I am currently in a relationship with someone who calls themselves a Masochist. We shall call him Jay. Alright...well...we have only been seeing each other for about a month, so I am not completely in tune with his behaviors or his history and many things I am afraid or shy to ask about.

He enjoys pain. A few of the friends he has had for a long time insist that he get help. I'm not sure if it's a "you're a freak, you need a shrink" or a "We love you and worry about you and you need help" sort of thing. He used to cut and burn himself but says he has not done it in a long time. I also used to cut and burn, but in my case cutting was a reflection of psychological problems and depression and I didn't go to a very extreme extent. He tells me that he is happy and that inflicting pain on himself or by someone else is strictly pleasurable and is not a reflection of emotional pain.

However, I can see the pain behind his smile at times and when he's drunk or half sleeping, he will become extremely emotional and will cry on me and all I can do is hold him and comfort him.

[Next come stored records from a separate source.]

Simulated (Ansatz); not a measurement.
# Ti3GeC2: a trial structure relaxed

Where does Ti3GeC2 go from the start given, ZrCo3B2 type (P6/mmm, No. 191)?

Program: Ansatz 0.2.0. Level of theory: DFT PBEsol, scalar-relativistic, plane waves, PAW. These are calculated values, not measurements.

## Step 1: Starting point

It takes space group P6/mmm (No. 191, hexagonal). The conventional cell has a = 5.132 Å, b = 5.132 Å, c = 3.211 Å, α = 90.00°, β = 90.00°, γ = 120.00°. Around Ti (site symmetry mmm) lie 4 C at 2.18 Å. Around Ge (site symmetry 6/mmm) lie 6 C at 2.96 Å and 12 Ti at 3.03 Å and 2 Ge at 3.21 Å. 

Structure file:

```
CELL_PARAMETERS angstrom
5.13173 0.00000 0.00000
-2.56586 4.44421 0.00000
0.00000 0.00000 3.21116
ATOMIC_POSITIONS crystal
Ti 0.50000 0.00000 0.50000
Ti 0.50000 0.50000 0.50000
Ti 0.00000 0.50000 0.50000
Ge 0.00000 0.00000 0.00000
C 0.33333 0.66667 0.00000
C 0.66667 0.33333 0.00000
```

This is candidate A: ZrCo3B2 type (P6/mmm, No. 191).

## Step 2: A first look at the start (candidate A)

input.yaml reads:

The next section is under a cut because it is contains sexual content:

During sex, he enjoys it when I bite and scratch him and has even told me that he'd like it if I punched him in the face while we're having sex. I am okay with biting and scratching, as I enjoy this too. I feel like it releases adrenaline or endorphins or something.  I am afraid of hurting him too much and that I am encouraging his pain inflicting behaviors.  Honestly, I don't think he could get off if I didn't bite him or something.   I care very much for Jay.  I am falling very hard, very quickly....and it's very very scary.  I want what is best for him, but I also want to be open minded and supportive.  I don't want to encourage behavior.  I feel like if I really cared about him, I wouldn't help him inflict pain to himself...but I don't want to deprive him of something pleasurable if it is really not harmful, just different and misunderstood.

Please Please Please Please help.

Comments

I don't really know what to say but I didn't want your courageous post to go by with no comments. All I can really offer in the way of any sort of help is to go with your instincts of what is best for you and for Jay. I'll be praying for you both. Take care and I really hope you find the answers you're seeking.

Thank you. I just want to be open and understanding to it, but I don't want to encourage any behavior that promotes some kind of psychological destruction. He says it has nothing to do with depression or whatever, but I believe he's not completely psychologically sound...I just get scared.